The study in the current dissertation aimed to answer these challenges through the use of computer technology. A turbine using NACA 0012 basic profile on its stator blades and NACA 0015 basic profile on its rotor blade was designed using a meridional flow analysis and cascade analysis. The stator blade was designed to have the same thickness, while the thickness of the rotor blade varies from hub to tip starts from 1 to 0,5. In addition, the coefficients of losses were investigated on some base profiles started from NACA 0010 up to NACA 0015. The viscosity effect through the application of boundary layers was implemented in the design of the turbine blade to predict the turbine performance under its actual flow condition. A coefficient in the form of a diffusion factor was given in the design process of the rotor blade to increase pressure distribution on the blade surface. Meridional flow analysis was carried out using the mixed vortex method, which was a combination of a free vortex and forced vortex criteria. Meridional flow analysis was carried out using the radial equilibrium method by controlling the tangential velocity with mixed vortex criteria which made the difference between the current turbine design in this study and the other axial hydro turbine design.
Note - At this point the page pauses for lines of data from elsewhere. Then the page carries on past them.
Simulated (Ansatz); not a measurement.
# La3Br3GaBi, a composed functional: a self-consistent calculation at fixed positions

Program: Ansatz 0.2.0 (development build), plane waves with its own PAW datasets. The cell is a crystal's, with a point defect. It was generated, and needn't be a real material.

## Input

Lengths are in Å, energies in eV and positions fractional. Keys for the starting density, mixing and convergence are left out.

Solution for meridional flow analysis was obtained from a numerical program similar to the REDES. Then, the cascade flow was analyzed using a potential flow solver and boundary layer solver. Cascade analysis was computed using the surface vorticity method or known as the vortex panel method. In addition, the vortex panel program was designed to produce pressure distribution and flow velocity on the hydrofoil surface for a boundary layer analysis. The result of the boundary layer was obtained from an approximation using an integral momentum equation. The Thwaites method was used to solve the flow in the laminar region, while the Head method solved the turbulent region. The transition from laminar to turbulent was identified by Mitchel's criterion based on changes in momentum thickness.
Several boundary layer parameters such as displacement thickness ?*, momentum thickness ?, shape factor H and friction coefficient Cf were validated using a similar program for hydrofoil analysis. The vortex panel program was first converted to an hydrofoil program by modifying t/l, then compared to Pablo and XFLR5. The result shows that the accuracy of the boundary layer program in the laminar flow was very good where the transition occurs at a point close to that shown by Pablo program, while the XFLR5 separation point was slightly further downstream of the hydrofoil. This was because of the XFLR5 program was written with a different technique from the current program. The prediction results of boundary layer parameters in turbulent flow showed a slight difference between the Author’s program with Pablo and XFLR5 but it was still quite good and reasonable. Furthermore, drag coefficient of cascade blade was higher than that single hydrofoil blade calculated at the same inlet angle. The cascade flow analysis with considering boundary layer was extended to various hydrofoil profiles with several variations of pitch chord ratio and outlet angle. The panel method was used to obtain the aerodynamic forces required in blade design more shortly. It also gave easier identification of energy losses in the hydrofoil cascade. The computation shows that the loss coefficient of hydrofoil cascade will increase when the camber angle was increased due to the pressure gradient and the separation flow in the high camber. Researchers could use the diagram to predict lift and loss coefficient more easily based on the parameter of the cascade blade that has been obtained.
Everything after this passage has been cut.